How to Transform Numerical to Categorical Data: Suitable For Highly Skewed or Non-Standard Distribution Flashcards
WHAT DO DISCRETIZATION TRANSFORMS DO? P303
Discretization transforms are a technique for transforming numerical input or output variables to have:
Discrete ordinal labels
Different data distribution
WHICH LIBRARY DO WE USE FOR CHANGING THE STRUCTURE AND DISTRIBUTION OF NUMERIC VARIABLES TO CATEGORICAL TO IMPROVE THE PERFORMANCE OF PREDICTIVE MODELS? P303
KBinsDiscretizer
WHAT ARE 3 COMMON METHODS WE CAN USE FOR GROUPING VALUES INTO K DISCRETE BINS? P305
ˆ Uniform: All bins in each feature have identical widths.

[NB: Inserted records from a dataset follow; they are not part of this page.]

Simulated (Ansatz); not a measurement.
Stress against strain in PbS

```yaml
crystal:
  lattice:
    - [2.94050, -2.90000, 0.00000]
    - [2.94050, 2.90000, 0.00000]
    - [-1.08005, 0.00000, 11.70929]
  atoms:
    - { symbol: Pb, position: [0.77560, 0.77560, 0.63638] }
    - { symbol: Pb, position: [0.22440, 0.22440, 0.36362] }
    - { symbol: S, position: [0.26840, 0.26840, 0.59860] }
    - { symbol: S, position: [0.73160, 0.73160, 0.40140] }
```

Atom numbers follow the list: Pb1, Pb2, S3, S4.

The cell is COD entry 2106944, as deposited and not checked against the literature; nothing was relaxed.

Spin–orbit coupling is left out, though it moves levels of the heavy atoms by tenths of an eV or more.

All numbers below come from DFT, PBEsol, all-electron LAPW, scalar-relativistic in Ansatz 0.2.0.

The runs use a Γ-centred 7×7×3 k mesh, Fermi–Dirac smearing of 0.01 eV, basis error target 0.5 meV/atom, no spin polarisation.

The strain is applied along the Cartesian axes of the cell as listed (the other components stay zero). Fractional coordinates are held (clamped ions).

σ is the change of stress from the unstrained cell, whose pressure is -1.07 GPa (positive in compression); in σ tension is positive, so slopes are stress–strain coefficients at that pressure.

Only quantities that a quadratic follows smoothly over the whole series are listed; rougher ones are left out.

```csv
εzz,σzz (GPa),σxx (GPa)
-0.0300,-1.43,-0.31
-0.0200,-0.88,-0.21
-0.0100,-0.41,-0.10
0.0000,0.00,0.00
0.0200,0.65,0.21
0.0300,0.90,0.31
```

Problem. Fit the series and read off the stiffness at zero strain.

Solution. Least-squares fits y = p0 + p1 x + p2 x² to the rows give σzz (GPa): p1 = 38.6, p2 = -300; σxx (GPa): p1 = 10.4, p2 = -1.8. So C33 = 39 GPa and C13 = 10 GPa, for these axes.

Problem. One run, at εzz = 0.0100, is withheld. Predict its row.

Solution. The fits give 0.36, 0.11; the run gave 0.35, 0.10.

ˆ Quantile: All bins in each feature have the approximately same number of points.
ˆ Kmeans: Clusters are identified and examples are assigned to each group.
WHAT ARE THE VALUES WE CAN USE FOR ‘STRATEGY’ PARAMETER OF KBINSDISCRETIZER? P305
Uniform, quantile, kmeans.
WHAT DOES N_BINS PARAMETER MEAN, IN KBINSDISCRETIZER BASED ON WHAT IS IT SET? P305
It controls the number of bins that will be created.
It must be set based on the choice of strategy.
HOW IS THE N_BINS CHOSEN FOR DIFFERENT STRATEGIES IN KBINSDISCRETIZER? P305
Uniform: flexible
Quantile: n_bins less than the number of observations or sensible percentile.
K-means: a value for the number of clusters that can be reasonably found
WHAT DOES ENCODE ARGUMENT CONTROLS IN KBINSDISCRETIZER? P305
It controls whether the transform will map each values to an integer value by setting “ordinal” or a one hot encoding “onehot”.
WHICH METHOD OF ENCODING IS PREFERRED IN KBINSDISCRETIZER? P305
Ordinal
WHEN DO WE USE ONEHOT, FOR ENCODE PARAMETER IN KBINSDISCRETIZER? P305
For example in the case of k-means clustering strategy
WHAT SORT OF RELATIONSHIPS CAN A MODEL LEARN WHEN WE USE ONEHOT ENCODING? P305
Non-ordinal relationships
WHICH RANGE IS SUITABLE FOR K-MEANS STRATEGY’S N_BINS IN KBINSDISCRETIZER? P312
3-5, unless the empirical distribution of the variable is complex.
DOES UNIFORM DISCRETIZATION TRANSFORM CHANGE THE PROBABILITY DISTRIBUTION? P309
No, Me: because the bin widths are all the same, it’s like creating a type of histogram
WHAT RANGE OF NUMBER IS SUITABLE FOR N_BINS OF QUANTILE STRATEGY IN KBINSDISCRETIZATION TRANSFORM? P315
5-10, unless there are a large number of observations or a complex empirical distribution, this number should be kept small.